On 9/21/22 09:45, Chung-Lin Tang wrote:
Hi Tom,
I had a patch submitted earlier, where I reported that the current way
of implementing
barriers in libgomp on nvptx created a quite significant performance
drop on some SPEChpc2021
benchmarks:
https://gcc.gnu.org/pipermail/gcc-patches/2022-September/600818.html
That previous patch wasn't accepted well (admittedly, it was kind of a
hack).
So in this patch, I tried to (mostly) re-implement team-barriers for NVPTX.
Ack.
Basically, instead of trying to have the GPU do CPU-with-OS-like things
that it isn't suited for,
barriers are implemented simplistically with bar.* synchronization
instructions.
Tasks are processed after threads have joined, and only if
team->task_count != 0
(arguably, there might be a little bit of performance forfeited where
earlier arriving threads
could've been used to process tasks ahead of other threads. But that
again falls into requiring
implementing complex futex-wait/wake like behavior. Really, that kind of
tasking is not what target
offloading is usually used for)
Please try to add this insight somewhere as a comment in the code, f.i.
in the header comment of bar.h.
Implementation highlight notes:
1. gomp_team_barrier_wake() is now an empty function (threads never
"wake" in the usual manner)
2. gomp_team_barrier_cancel() now uses the "exit" PTX instruction.
3. gomp_barrier_wait_last() now is implemented using "bar.arrive"
4. gomp_team_barrier_wait_end()/gomp_team_barrier_wait_cancel_end():
The main synchronization is done using a 'bar.red' instruction. This
reduces across all threads
the condition (team->task_count != 0), to enable the task processing
down below if any thread
created a task. (this bar.red usage required the need of the second
GCC patch in this series)
This patch has been tested on x86_64/powerpc64le with nvptx offloading,
using libgomp, ovo, omptests,
and sollve_vv testsuites, all without regressions. Also verified that
the SPEChpc 2021 521.miniswp_t
and 534.hpgmgfv_t performance regressions that occurred in the GCC12
cycle has been restored to
devel/omp/gcc-11 (OG11) branch levels. Is this okay for trunk?

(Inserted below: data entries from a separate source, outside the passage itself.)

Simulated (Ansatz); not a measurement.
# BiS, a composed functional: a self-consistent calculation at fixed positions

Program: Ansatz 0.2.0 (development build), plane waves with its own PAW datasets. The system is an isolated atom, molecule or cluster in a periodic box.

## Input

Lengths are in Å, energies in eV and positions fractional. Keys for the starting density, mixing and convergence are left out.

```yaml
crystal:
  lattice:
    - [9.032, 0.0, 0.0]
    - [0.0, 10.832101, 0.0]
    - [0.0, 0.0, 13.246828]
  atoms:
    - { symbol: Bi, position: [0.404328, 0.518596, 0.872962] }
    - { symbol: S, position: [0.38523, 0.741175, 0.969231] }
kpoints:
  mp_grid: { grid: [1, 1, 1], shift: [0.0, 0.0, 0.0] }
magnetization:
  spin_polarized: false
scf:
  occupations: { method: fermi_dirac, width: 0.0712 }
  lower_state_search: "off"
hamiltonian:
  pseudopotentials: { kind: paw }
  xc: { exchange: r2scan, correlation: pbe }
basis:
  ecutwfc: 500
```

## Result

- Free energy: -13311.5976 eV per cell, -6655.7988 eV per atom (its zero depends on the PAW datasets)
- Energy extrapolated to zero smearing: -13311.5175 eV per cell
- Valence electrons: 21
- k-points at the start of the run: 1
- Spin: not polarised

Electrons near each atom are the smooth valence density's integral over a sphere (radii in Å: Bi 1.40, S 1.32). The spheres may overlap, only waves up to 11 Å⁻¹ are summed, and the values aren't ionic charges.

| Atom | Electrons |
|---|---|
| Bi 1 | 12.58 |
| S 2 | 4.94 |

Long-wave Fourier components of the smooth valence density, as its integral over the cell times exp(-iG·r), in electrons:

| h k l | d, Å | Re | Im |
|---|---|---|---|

AFAIU the waiters and lock fields are longer used, so they can be removed.
Yes, LGTM, please apply (after the other one).
Thanks for addressing this.
FWIW, tested on NVIDIA RTX A2000 with driver 525.60.11.
(also suggest backporting to GCC12 branch, if performance regression can
be considered a defect)
That's ok, but wait a while after applying on trunk before doing that,
say a month.
Thanks,
- Tom
Thanks,
Chung-Lin
libgomp/ChangeLog:
2022-09-21 Chung-Lin Tang <clt...@codesourcery.com>
* config/nvptx/bar.c (generation_to_barrier): Remove.
(futex_wait,futex_wake,do_spin,do_wait): Remove.
(GOMP_WAIT_H): Remove.
(#include "../linux/bar.c"): Remove.
(gomp_barrier_wait_end): New function.
(gomp_barrier_wait): Likewise.
(gomp_barrier_wait_last): Likewise.
(gomp_team_barrier_wait_end): Likewise.
(gomp_team_barrier_wait): Likewise.
(gomp_team_barrier_wait_final): Likewise.
(gomp_team_barrier_wait_cancel_end): Likewise.
(gomp_team_barrier_wait_cancel): Likewise.
(gomp_team_barrier_cancel): Likewise.
* config/nvptx/bar.h (gomp_team_barrier_wake): Remove
prototype, add new static inline function.